Wednesday, May 22, 2019

May 15, 2019

In the spring of 2019, floodwaters overwhelmed levees across the Midwest, drenching towns and causing billions of dollars in infrastructure and crop damage. Record downpours in Tennessee provoked a state of emergency and led to mudslides. In California, heavy precipitation damaged thousands of buildings. Extreme rain events have devastated communities around the nation — and the frequency and severity of such events are expected to worsen in a warming world.

Human-caused climate change intensifies the heaviest downpours. More than 70% of the planet’s surface is water, and as the world warms, more water evaporates from oceans, lakes, and soils. Every 1°F rise also allows the atmosphere to hold 4% more water vapor. So when weather patterns lead to heavy rain, there is even more moisture available for stronger downpours, increasing the risk and severity of flooding.

Floods often happen on the rainiest day of the year — the single calendar day with the most precipitation. Climate Central tracked how these wet days are trending over time, analyzing data for 244 cities around the country. In most areas, rainfall extremes have intensified as the climate has warmed.

Since 1950, the wettest day of the year has gotten wetter in 79% of the cities analyzed. For 32 cities, that day’s extreme precipitation has increased by an inch or more, based on an analysis of the linear trend (detailed methodology below). Houston, Texas tops the list with an additional 2.78 inches of rain, followed by Greenville, North Carolina (2.44 inches), Hattiesburg, Mississippi (1.94 inches), and Baton Rouge, Louisiana (1.91 inches). All four are located in the Southeast, the wettest part of the nation, where cities average 50-70 inches of rainfall annually.

In addition to getting stronger, extreme downpours are happening more frequently than in the past. In 80% of the cities analyzed, the top 1% of rain events have been recorded disproportionately recently. This recent swell is strongest in Clarksburg, West Virginia; Louisville, Kentucky; and Marquette, Michigan.

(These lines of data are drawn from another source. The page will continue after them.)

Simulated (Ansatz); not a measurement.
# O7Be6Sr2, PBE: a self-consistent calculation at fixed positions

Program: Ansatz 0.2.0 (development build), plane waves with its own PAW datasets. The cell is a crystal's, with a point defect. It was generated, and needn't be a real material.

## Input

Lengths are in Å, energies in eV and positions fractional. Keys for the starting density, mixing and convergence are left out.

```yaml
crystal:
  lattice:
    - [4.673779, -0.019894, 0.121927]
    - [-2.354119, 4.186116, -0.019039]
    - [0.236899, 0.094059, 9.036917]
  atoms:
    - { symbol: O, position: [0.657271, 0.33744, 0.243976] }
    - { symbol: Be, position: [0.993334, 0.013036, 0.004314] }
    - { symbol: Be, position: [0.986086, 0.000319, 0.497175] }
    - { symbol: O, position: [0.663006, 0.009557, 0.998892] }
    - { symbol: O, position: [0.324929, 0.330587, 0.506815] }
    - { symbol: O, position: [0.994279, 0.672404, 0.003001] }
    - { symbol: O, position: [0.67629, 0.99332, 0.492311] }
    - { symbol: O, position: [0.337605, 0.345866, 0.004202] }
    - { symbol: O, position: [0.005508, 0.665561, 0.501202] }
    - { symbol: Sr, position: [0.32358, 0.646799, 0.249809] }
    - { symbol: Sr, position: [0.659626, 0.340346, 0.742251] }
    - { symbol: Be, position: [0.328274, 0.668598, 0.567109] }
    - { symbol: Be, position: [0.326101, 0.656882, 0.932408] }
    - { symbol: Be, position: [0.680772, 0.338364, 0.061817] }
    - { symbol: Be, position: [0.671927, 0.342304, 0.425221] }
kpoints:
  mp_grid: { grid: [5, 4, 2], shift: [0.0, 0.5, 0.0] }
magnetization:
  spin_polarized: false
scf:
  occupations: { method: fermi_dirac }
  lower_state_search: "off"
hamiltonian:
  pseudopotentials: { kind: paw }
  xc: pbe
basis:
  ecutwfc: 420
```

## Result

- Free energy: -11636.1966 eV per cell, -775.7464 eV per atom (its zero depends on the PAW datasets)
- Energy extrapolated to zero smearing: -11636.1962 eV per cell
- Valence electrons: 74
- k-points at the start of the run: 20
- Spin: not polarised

All-time records for rainfall have also surged recently. Nearly all the cities analyzed have data since 1950; 78% have data going back at least a century. If there were no trend in extreme rainfall, the all-time records would be evenly distributed across that century or more. However, 35% of cities have set their rainfall records since 1990. The most recent records in our analysis come from Hurricane Harvey, which dumped one-day totals of 16 inches in Houston and an astounding 26 inches in Beaumont, Texas.